Interview with James Frenkel

By Theresa Rizzo

Date:  December 2011

 

Bio: James Frenkel has worked in publishing since 1971. He has, at various times, been an editor, an agent, a packager and a publisher. The one constant in his career has been editing. He has worked for Dell Publishing/Delacorte Press, Grosset & Dunlap, Macmillan Publishing, and for the past twenty-five years has edited books for Tom Doherty Associates (Tor Books/Forge Books). He has edited hundreds of books since he began, ranging from a potpourri of non-fiction (self-help; health-and-fitness; biographies/memoirs; cookbooks; crossword-puzzle books; comic-strip books; science; history; sports; the occult) to a wide range of fiction: contemporary fiction; mysteries and thrillers; historical fiction; fantasy; science fiction; romantic fiction; adventure novels; Young Adult fiction; film and tie-in novels. He is currently a Senior Editor for TDA, and for twenty years has been the packager of The Year's Best Fantasy and Horror anthology series published by St. Martin's Press.

 

  1. Which categories do you currently acquire?  Which category has a special/constant place in your heart?

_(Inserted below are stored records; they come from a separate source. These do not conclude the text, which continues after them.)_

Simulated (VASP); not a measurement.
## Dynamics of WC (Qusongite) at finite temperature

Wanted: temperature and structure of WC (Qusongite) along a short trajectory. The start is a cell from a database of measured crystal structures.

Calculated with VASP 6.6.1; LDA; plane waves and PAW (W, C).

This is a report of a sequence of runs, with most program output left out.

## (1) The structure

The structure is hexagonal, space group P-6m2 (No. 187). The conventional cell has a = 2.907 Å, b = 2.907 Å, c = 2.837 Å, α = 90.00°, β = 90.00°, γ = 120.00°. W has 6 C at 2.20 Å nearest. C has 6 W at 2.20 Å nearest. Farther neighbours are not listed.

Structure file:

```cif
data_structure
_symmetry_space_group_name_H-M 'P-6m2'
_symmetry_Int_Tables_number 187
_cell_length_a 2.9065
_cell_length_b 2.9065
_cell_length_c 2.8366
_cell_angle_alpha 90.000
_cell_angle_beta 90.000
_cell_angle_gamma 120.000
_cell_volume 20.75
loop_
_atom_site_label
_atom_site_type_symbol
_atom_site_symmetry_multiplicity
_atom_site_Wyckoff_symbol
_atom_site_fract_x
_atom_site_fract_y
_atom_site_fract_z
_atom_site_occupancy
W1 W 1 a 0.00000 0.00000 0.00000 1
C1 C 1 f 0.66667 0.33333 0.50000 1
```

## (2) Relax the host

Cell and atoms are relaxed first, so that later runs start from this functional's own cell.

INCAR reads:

    Answer: I am acquiring science fiction, fantasy, mystery, thriller, urban fantasy, historical fiction, and some non-fiction, especially science and sports. If forced to choose, I would have to say that science fiction is the nearest and dearest to me. But it’s an unfair question, because I also love fantasy, mystery, thrillers, and historical fiction . . . not fair to make me choose—it’s like saying, “We are going to drown one of your two children. Which one do you want to save?”

 

  1. What length synopsis do you prefer to see with a partial?  Single spaced or double?

 

Answer: Always double-spaced; between five and seven pages, generally.

 

  1. In terms of submissions, what are you sick to death of and what would you like to see more of?

Answer: There’s way too much urban fantasy right now. I’d love to see more really good mysteries, especially cozies.

 

 

  1.  What are the most compelling elements you feel are necessary for a good
     read?   What particularly grabs your attention?


    Answer: characters that I can really care about are the most important thing. And of course, a big concept is always helpful.

 

 

  1. For you, which elements in a fiction submission are terminal problems garnering automatic rejections and which are tempting and fixable meriting a look at a revision if a talented author is willing to accept your advice? 
    1. Voice—if the voice is not strong, that’s terminal.
    2. Weak Grammar—can be fixed.
    3. Common plot—deadly, unless there’s a special twist to it.
    4. Poor character development—people define character development in different ways. It’s always helpful if characters are well developed; it’s _crucial_ that they be people the reader relates to.
    5. Story is too controversial (ie rape, politics, religion—what else?)—not a problem. If it’s a terrific book otherwise, controversy isn’t a real problem.
    6. Mediocre / uninspired writing—that’s a killer.
    7. Excessive use of violence or cursing—depends on the target audience.
    8. Lacking genre –specific requirements like, suspense/sexual tension/ world-building
    9. Pacing is off—plot is too slow—can be fixed.
    10. Story starts in wrong spot—can be fixed.
    11. Ending is unsatisfactory—can be fixed.
    12. Other—storytelling—if the narrative doesn’t compel, nothing else matters. It’s dead in the water.

 

  1. Does meeting an author face-to-face at a conference make a difference in your response time, the submission process, or the rejection process (ie. Form letter vs a few sentences of advice)?

 

Answer: Sometimes. Authors need to understand that it’s the work that matters. Whether one gets a form letter or advice depends more on the quality of the work than whether I’ve met the author. I always try to be polite and considerate, regardless. I don’t really do form rejections, regardless.

 

 

  1. Besides the writing, the story and the talent, what are the most important elements you look for in an author, ie. contest wins, cooperativeness, affiliations to writers organizations, knowledge of publishing industry, promotability, etc?

 

Answer: If everything else is equal, it’s always helpful if an author has some clue about promoting his or her work on the internet and in the real world. Being realistic, cooperative and having a clue about how publishing works is all helpful.

 

 

  1. Do you have any pet peeves?

 

Answer: I tire of writers who think that tricksy gambits—odd narrative approaches such as first-or-second person p.o.v., present tense; short, sharp sentences in abundance . . .

 

 

  1. What are you addicted to?

 

Answer: great story.

 

 

  1. What have you always wanted to do?

 

Answer: be an astronaut

 

 

  1. Do you have a favorite quote?

 

Answer: This is doubtless a paraphrase, and I don’t remember who said it:

 

The price of freedom is eternal vigilance.